Congressman Cohen Introduces the Transnational Repression Accountability and Prevention (TRAP) Act

July 29, 2021
Press Release
Aim is to end INTERPOL abuse by autocrats seeking to silence dissent

WASHINGTON – Congressman Steve Cohen (TN-09), the Co-Chairman of the Commission on Security and Cooperation in Europe, also known as the Helsinki Commission, today introduced the Transnational Repression Accountability and Prevention (TRAP) Act along with Ranking Member Congressman Joe Wilson (SC-02). This bill is intended to end abuse of the International Criminal Police Organization (INTERPOL) by autocrats misusing its detention mechanisms to pursue, harass, or persecute political opponents and dissidents with trumped up criminal charges.

 

Congressman Cohen made the following statement:

 

“Using the legal system and INTERPOL to harass political opponents is becoming far too common. Russia, Azerbaijan, Kazakhstan, Tajikistan, and Turkey frequently issue meritless INTERPOL requests that violate key provisions of INTERPOL’s Constitution, subjecting international travelers to unnecessary inconvenience. The TRAP Act cracks down on the misuse of these tools to prevent autocrats from harassing their own citizens overseas.”

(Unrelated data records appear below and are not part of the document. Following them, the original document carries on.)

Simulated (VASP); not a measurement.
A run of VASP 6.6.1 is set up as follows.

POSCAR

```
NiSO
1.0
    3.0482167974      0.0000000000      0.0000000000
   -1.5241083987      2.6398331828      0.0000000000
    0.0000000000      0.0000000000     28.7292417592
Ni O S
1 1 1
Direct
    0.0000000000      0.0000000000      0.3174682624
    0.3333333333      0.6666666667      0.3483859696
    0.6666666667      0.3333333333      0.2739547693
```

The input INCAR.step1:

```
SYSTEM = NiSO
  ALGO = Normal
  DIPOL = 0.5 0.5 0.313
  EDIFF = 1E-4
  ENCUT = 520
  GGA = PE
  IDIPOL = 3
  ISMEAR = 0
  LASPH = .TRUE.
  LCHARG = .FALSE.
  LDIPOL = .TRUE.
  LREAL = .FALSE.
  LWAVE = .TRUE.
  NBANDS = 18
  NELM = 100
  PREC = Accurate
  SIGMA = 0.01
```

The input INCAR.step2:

Commissioner Wilson made the following statement:

“Dictators are increasingly pursuing political opponents and dissidents across borders. Through surveillance, harassment, and even assassination, these autocrats are attempting to build a world safe for authoritarianism—where speaking out against brutal regimes might destroy your life. It is imperative that we fight back. INTERPOL abuse is one of the worst forms of this transnational repression and I am pleased to introduce the TRAP Act with other Helsinki Commission leaders to curb it.”

The Transnational Repression Accountability and Prevention (TRAP) Act responds to the emerging threat of transnational repression by:

  • Establishing priorities for the U.S. in responding to INTERPOL abuse and promoting reform within INTERPOL; 
  • Identifying areas for improvement in the U.S. government’s response to INTERPOL abuse; and 
  • Protecting the U.S. judicial system from the influence of abusive INTERPOL notices.